Rather than budgeting, I think we need to reframe this exercise to one of developing a good spending plan.
The US Dept. of Labor did a 2010 survey to see where the average consumer spends their annual paycheck. According to their findings the average consumer spends the following:
- 34.4% Housing
- 16.0% Transportation
- 12.7% Food
- 11.2% Personal Insurance and Pensions
- 06.6% Health Care
- 05.2% Entertainment
- 03.5% Apparel and services
- 03.4% Cash
- 07.0% Everything Else
While this information is interesting, it doesn’t really tell us if these figures are an appropriate “guideline” for every family. While, it provides us a place to begin, the fact remains that each of us is unique and our situations all vary. The question, therefore, is what does a “balanced” household spending plan look like?

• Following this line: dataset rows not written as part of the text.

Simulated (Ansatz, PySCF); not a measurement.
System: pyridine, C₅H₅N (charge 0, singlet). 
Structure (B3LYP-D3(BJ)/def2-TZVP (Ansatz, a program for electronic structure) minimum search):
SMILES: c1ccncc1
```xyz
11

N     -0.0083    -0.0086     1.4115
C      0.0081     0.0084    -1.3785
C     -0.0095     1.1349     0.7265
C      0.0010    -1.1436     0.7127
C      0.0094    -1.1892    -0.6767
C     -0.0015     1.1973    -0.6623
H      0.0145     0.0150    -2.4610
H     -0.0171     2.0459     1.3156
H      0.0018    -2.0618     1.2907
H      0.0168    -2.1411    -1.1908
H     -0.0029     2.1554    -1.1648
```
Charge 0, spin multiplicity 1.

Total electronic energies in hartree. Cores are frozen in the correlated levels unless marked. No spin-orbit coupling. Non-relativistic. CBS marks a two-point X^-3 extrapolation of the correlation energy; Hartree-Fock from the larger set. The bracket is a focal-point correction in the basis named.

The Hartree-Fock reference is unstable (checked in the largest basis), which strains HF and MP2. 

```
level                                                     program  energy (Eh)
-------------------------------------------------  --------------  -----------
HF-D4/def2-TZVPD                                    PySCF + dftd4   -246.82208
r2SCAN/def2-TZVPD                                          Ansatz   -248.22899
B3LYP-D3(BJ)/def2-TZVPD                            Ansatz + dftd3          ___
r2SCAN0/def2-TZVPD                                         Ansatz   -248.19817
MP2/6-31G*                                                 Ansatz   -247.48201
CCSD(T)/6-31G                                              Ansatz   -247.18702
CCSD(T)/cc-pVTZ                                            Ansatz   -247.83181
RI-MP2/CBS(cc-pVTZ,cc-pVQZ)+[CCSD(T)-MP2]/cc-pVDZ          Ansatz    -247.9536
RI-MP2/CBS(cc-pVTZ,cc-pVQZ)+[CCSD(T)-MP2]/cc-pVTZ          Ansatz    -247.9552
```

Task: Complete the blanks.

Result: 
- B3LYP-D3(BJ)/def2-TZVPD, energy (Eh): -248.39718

There is a direct relationship to the amount of income you bring in and a reasonable plan for spending your hard earned dollars. Most financial planners will tell you to make sure your “fixed expenses” are covered first. Fixed expenses can include housing, food, clothing, transportation, the necessities of living and working. For some of us that will be 100 percent of the income we bring in so the percentages above would change and some expenses would disappear all together.
For others, there may be money left over each month. If that is the case, you then need to look at what would happen if you got sick and couldn’t work or died unexpectedly. What would the financial impact be on your family? It may be appropriate to look into purchasing or increasing the amount of life and disability income insurance that you have. Many companies offer these as employee benefits at reduced cost so check with your employer to see what they offer. If your company does not provide these types of benefits, meet with an insurance agent and have them shop the market for policies that fit your needs and your spending plan.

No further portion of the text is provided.